Are banks being picky in following rate changes?

Consumers partly benefited from past cuts, but now feel the BoC’s rate hike in full

Are banks being picky in following rate changes?

Canada’s major banks are passing on the full weight of the 0.25% rate hike from the Bank of Canada (BoC) to consumers — even though they didn’t give clients the full savings from past rate cuts.

The move has Vince Gaetano, a principal at mortgage broker monstermortgage.ca, wondering whether the big banks are intentionally gouging consumers, according to the Financial Post.

“There is always a focus on profits and getting more money out of the pockets of Canadians,” Gaetano told the publication. “The last Bank of Canada decrease of 0.25% only garnered a benefit of 0.15% to Canadian borrowers. This happened [during] the last two rate decreases.”

Royal Bank of Canada (RBC) was first to increase its rates, announcing a rise in prime lending rates from 2.7% to 2.95% effective July 13. In the same day, the other major banks followed suit with similar increases.

“The Bank of Canada rate is one reference point that we use to set our prime rate and is not the sole driver of the bank’s funding costs,” RBC told the Post in an email. “In a persistently low rate environment, funding costs have steadily increased over the past few years.”

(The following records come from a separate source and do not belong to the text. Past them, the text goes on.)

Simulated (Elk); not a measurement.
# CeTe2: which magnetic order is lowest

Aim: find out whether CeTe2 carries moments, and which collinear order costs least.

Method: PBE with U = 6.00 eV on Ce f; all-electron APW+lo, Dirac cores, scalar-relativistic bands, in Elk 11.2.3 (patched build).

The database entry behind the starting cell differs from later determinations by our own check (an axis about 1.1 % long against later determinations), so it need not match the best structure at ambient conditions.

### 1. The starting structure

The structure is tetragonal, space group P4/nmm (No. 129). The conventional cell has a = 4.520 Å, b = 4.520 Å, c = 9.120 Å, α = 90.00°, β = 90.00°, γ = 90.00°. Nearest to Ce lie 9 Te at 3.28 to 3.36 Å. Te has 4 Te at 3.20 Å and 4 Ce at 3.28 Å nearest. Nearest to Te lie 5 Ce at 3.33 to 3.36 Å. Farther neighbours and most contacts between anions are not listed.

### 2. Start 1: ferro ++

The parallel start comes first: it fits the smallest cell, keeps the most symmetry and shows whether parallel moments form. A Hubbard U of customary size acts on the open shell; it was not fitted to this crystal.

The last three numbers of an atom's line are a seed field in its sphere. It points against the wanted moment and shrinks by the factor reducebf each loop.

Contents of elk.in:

While the prime lending rate at most banks traditionally tracks the BoC’s overnight lending, it hasn’t always done so. In 2015, the major banks did not fully match two rate cuts from the central bank, resulting in a 0.2% spread that hasn’t been recovered since.

In 2008, during the time of the late Jim Flaherty as finance minister, the central bank cut its prime lending rate by 50 basis points; the banks cut theirs by just 25, but agreed to further cuts after Ottawa declared it would provide more liquidity in the mortgage sector.

“As Minister of Finance, I do not comment on the Bank’s independent decision,” Liberal Finance Minister Bill Morneau said in an email to the Post.

The 25-point increase by the banks results in an increase of $50 in monthly interest costs on a $400,000 mortgage with a 25-year amortization, according to James Laird, co-founder of ratehub.ca.

“I don’t know if I know the truth,” Laird said when asked whether funding costs at banks actually justify them passing on the full increase. “Was I surprised when some of the savings were not entirely passed along (in 2015)? I wasn’t. … They focus on their bottom line and best move for bottom line is for them all to move up in unison by 25 basis points.”

Around a year ago, when other banks were paying 2.7%, Toronto-Dominion Bank (TD Bank) moved prime to 2.85% for variable rates and home equity lines of credit. In response to the recent hike, it moved its mortgage prime rate to 3.1%.

“All those people in variable rate mortgages, nothing happened [in terms of a central bank rate move] and TD changed their rates,” Laird said, though he acknowledged that  variable-rate products still save consumers money compared to fixed-rate alternatives around 90% of the time.

In a statement, TD Bank said “adjusting our rates is not a decision we take lightly. We look at a number of factors when determining rates including the competitive landscape, the cost of lending, managing risk and the Bank of Canada’s overnight rate.”